An application of triangulation when considering an issue A would be to listen to (genuinely) and understand (from their proponents' perspectives) the ¬A narratives, the †A narratives, and the neutral/undecided narratives BEFORE coming to one's own conclusion. ("¬" = negation, "†" = affirmation, per https://en.wikipedia.org/wiki/List_of_logic_symbols -- but personally, I don't speak symbolese, lol.)

Four points define a 3-D coordinate system (width, height, depth) within a 4-D "space". Think of it like a 22nd Century version of a pad of Post-It notes capable of static 3-D renderings that you flip through to give the illusion of 3-D objects in motion. Or for that matter, a hologram that is a series of 2-D images projected onto a 3-D medium to give the illusion of 3-D objects in motion.
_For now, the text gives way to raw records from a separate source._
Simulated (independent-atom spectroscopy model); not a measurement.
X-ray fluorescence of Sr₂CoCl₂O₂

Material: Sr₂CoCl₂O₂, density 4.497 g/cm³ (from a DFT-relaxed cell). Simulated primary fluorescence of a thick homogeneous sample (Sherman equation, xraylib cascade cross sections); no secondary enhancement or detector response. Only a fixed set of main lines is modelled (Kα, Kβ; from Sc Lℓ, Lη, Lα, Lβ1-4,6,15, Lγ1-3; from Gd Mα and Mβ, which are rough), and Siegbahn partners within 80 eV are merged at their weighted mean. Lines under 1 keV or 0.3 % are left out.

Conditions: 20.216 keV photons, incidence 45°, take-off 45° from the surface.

This implies the element of time, which has often been called the fourth dimension. But then what about motion?

A rock lying on the ground that someone picks up and throws at your head at 60 MPH (unless you're an athlete, that's about all you'd be able to manage) is the same rock, but considering the consequences those two different *velocities*, it might as well be two different rocks. Or, let's say the rock-thrower is a really bad aim. Again, a *trajectory* that will hit your head is worlds apart from a trajectory that would miss -- even if it's only by an inch.

That's a pretty big oversight, given that nothing we know of exists statically. Everything but everything is in motion.

Notice that even our most sophisticated disciplines -- even the ones that study trajectory and velocity -- do not incorporate velocity or trajectory or even recognize them *in their methodologies used as the means to study them*. In other words, before thinking about *anything*, even our premiere thinkers first translate their objects of study into static terms (which is what calculus does) and then analyze the freeze-frames. There's nothing wrong with that, but since that's all we've ever done (so far), it has left us with the impression that it's all that could ever be done. Any decent logic freshman could point out the problem in that assumption.

I'm neither mathematician nor "hard" scientist, but I dabble enough to satisfy my needs. I'm a sociologist whose interests bring me to these musings from the people side, trying to understand how we think and feel and interrelate/interact; and part of that is to identify the context and boundaries for those phenomena, and then to imagine to where we could expand them and how we could manage to do it.